The short answer is yes, you can file bankruptcy. But then you have to ask if that will discharge (get rid of) those gambling debts. The answer to that depends of in what state you gambled and ran up those debts.
• California – California gambling debts are treated like any other debts. Of course if it looks like you intended to file bankruptcy when you ran up the gambling debt, you may have a problem. Or they may be considered "luxury" goods for services if incurred within 70 days before filing bankruptcy. But that's really no different than for other types of debt.

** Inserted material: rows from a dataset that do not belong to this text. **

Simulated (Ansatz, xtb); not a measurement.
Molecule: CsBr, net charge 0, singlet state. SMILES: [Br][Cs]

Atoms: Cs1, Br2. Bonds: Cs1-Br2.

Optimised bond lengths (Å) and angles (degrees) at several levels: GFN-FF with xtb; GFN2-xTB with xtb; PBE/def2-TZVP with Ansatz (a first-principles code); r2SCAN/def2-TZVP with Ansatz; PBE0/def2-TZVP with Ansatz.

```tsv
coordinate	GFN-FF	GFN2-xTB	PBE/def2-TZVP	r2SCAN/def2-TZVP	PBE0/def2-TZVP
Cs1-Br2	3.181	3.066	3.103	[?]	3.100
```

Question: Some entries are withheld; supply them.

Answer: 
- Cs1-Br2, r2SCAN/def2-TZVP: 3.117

• Nevada – In Nevada, gambling is a huge industry and casinos have political power. In Nevada, casino markers are treated like checks, and the failure to pay a marker is a "bad check" felony. If you are in this situation, time is of the essence. File bankruptcy before the casino deposits your check or marker, and you avoid criminal prosecution. File afterward, and your matter will be referred to the District Attorney. Assuming you don't live in Nevada but only gambled there, make sure your local bankruptcy attorney contacts a Nevada bankruptcy attorney so you get the best result possible and don't get a criminal conviction.
• Other states – In most states, the result will be like California. But your bankruptcy attorney will have to check to make sure that state doesn't have laws similar to Nevada.
That's definitely a short course only, but it covers the basics and in particular warns you about Nevada gambling debts where the odds are very much stacked in favor of the house.